17. But the goodness of Jehovah is from everlasting to everlasting upon them that fear him, and his righteousness upon the children’s children; 18. To those who keep his covenant, and remember his statutes to do them

 

17. But the goodness of Jehovah, etc The Psalmist leaves nothing to men to rely upon but the mercy of God; for it would be egregious folly to seek a ground of confidence in themselves. After having shown the utter emptiness of men, he adds the seasonable consolation, that, although they have no intrinsic excellence, which does not vanish into smoke, yet God is an inexhaustible fountain of life, to supply their wants. This contrast is to be particularly observed; for whom does he thus divest of all excellence? The faithful who are regenerated by the Spirit of God, and who worship him with true devotion, these are the persons whom he leaves nothing on which their hope may rest but the mere goodness of God. As the Divine goodness is everlasting, the weakness and frailty of the faithful does not prevent them from boasting of eternal salvation to the close of life, and even in death itself. David does not confine their hope within the limits of time — he views it as commensurate in duration with the grace on which it is founded. To goodness is subjoined righteousness, a word, as we have had occasion frequently to observe before, denoting the protection by which God defends and preserves his own people. He is then called righteous, not because he rewards every man according to his desert, but because he deals faithfully with his saints, in spreading the hand of his protection over them. The Prophet has properly placed this righteousness after goodness, as being the effect of goodness. He also asserts that it extends to the children and children’s children, according to these words in Deuteronomy 7:9, “God keepeth mercy to a thousand generations.” It is a singular proof of his love that he not only receives each of us individually into his favor, but also herein associates with us our offspring, as it were by hereditary right, that they may be partakers of the same adoption. How shall He cast us off, who, in receiving our children and children’s children into his protection, shows to us in their persons how precious our salvation is in his sight?

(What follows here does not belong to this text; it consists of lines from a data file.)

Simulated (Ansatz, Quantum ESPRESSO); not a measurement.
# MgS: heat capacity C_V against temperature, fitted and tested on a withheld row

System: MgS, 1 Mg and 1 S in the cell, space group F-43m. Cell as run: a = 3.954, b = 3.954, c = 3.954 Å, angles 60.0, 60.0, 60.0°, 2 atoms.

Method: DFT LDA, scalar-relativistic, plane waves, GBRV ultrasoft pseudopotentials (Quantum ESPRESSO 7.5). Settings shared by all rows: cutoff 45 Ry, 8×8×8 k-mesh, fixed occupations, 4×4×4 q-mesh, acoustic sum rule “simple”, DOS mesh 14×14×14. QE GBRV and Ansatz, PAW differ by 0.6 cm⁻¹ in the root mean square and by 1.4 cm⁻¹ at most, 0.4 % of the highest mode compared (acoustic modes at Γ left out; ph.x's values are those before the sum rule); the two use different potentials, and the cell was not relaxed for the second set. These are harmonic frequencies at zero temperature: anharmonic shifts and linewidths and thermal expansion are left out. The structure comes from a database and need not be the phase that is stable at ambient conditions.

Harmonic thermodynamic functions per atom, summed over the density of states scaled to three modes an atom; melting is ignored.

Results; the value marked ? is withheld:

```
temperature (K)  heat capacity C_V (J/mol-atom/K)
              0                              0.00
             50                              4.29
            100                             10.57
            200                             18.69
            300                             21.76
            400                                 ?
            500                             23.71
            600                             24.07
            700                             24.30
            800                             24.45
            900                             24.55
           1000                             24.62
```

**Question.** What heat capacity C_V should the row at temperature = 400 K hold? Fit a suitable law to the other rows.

Farther, as nothing is more easy than for hypocrites to flatter themselves under a false pretext, that they are in favor with God, or for degenerate children groundlessly to apply to themselves the promises made to their fathers, it is again stated, by way of exception, in the 18th verse, that God is merciful only to those who, on their part, keep his covenant, which the unbelieving make of none effect by their wickedness. The keeping, or observing of the covenant, which is here put instead of the fear of God, mentioned in the preceding verse, is worthy of notice; for thus David intimates that none are the true worshippers of God but those who reverently obey his Word. Very far from this are the Papists, who, thinking themselves equal to the angels in holiness, nevertheless shake off the yoke of God, like wild beasts, by trampling under foot his Holy Word. David, therefore, rightly judges of men’s godliness, by their submitting themselves to the Word of God, and following the rule which he has prescribed to them. As the covenant begins with a solemn article containing the promise of grace, faith and prayer are required, above all things, to the proper keeping of it. Nor is the additional clause superfluous — who remember his statutes; for, although God is continually putting us in mind of them, yet we soon slide away to worldly cares — are confused by a multiplicity of avocations, and are lulled asleep by many allurements. Thus forgetfulness extinguishes the light of truth, unless the faithful stir up themselves from time to time. David tells us that this remembrance of God’s statutes has an invigorating effect when men employ themselves in doing them. Many are sufficiently forward to discourse upon them with their tongues whose feet are very slow, and whose hands are well nigh dead, in regard to active service.